Compute k-nearest neighbors for the data.

Returns: (knn_indices, knn_dists, rp_forest)

umap.fuzzy_simplicial_set(X, n_neighbors, random_state, metric, metric_kwds={}, knn_indices=None, knn_dists=None, angular=False, set_op_mix_ratio=1.0, local_connectivity=1.0, apply_set_operations=True, verbose=False, return_dists=None)

Construct fuzzy simplicial set representation of the data.

Returns: Fuzzy simplicial set as sparse matrix

umap.simplicial_set_embedding(data, graph, n_components, initial_alpha, a, b, gamma, negative_sample_rate, n_epochs, init, random_state, metric, metric_kwds, densmap, densmap_kwds, output_dens, output_metric, output_metric_kwds, euclidean_output, parallel=False, verbose=False)

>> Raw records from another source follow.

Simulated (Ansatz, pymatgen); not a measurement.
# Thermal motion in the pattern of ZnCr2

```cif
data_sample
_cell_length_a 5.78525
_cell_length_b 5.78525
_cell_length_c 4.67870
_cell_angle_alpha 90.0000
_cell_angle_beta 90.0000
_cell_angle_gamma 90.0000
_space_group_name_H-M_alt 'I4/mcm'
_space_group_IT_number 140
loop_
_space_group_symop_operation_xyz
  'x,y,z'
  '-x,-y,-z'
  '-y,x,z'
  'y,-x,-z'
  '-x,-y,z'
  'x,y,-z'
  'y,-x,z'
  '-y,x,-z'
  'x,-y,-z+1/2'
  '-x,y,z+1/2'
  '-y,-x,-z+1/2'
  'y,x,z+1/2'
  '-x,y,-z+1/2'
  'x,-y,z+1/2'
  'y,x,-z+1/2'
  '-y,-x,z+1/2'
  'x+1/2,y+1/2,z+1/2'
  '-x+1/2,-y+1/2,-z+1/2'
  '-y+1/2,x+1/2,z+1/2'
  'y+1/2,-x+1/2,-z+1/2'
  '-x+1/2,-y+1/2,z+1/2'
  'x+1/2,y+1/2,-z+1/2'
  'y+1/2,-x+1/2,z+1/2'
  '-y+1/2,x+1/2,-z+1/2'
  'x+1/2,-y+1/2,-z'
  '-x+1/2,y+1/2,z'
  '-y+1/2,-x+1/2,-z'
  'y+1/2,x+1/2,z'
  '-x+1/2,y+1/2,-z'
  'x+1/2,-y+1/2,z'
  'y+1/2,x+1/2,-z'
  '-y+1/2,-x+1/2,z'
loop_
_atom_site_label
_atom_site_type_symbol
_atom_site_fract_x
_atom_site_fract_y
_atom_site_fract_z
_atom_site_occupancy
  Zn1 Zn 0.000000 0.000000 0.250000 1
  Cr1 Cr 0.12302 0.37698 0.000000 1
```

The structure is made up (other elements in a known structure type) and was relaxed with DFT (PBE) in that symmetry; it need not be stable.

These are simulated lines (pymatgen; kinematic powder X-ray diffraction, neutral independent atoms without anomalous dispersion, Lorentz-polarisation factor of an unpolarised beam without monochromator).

Perform the optimization to find a low-dimensional embedding.

Returns: Embedding array

umap.find_ab_params(spread, min_dist)

Fit a, b params for the UMAP curve from spread and min_dist.

Returns: (a, b) tuple

AlignedUMAP Class

umap.AlignedUMAP(n_neighbors=15, n_components=2, metric='euclidean', metric_kwds=None, n_epochs=None, learning_rate=1.0, init='spectral', alignment_regularisation=0.01, alignment_window_size=3, min_dist=0.1, spread=1.0, low_memory=False, set_op_mix_ratio=1.0, local_connectivity=1.0, repulsion_strength=1.0, negative_sample_rate=5, transform_queue_size=4.0, a=None, b=None, random_state=None, angular_rp_forest=False, target_n_neighbors=-1, target_metric='categorical', target_metric_kwds=None, target_weight=0.5, transform_seed=42, force_approximation_algorithm=False, verbose=False, unique=False)

UMAP variant for aligning multiple related datasets.

Additional Parameters

alignment_regularisation (float, default: 1e-2)

Strength of alignment regularization between datasets.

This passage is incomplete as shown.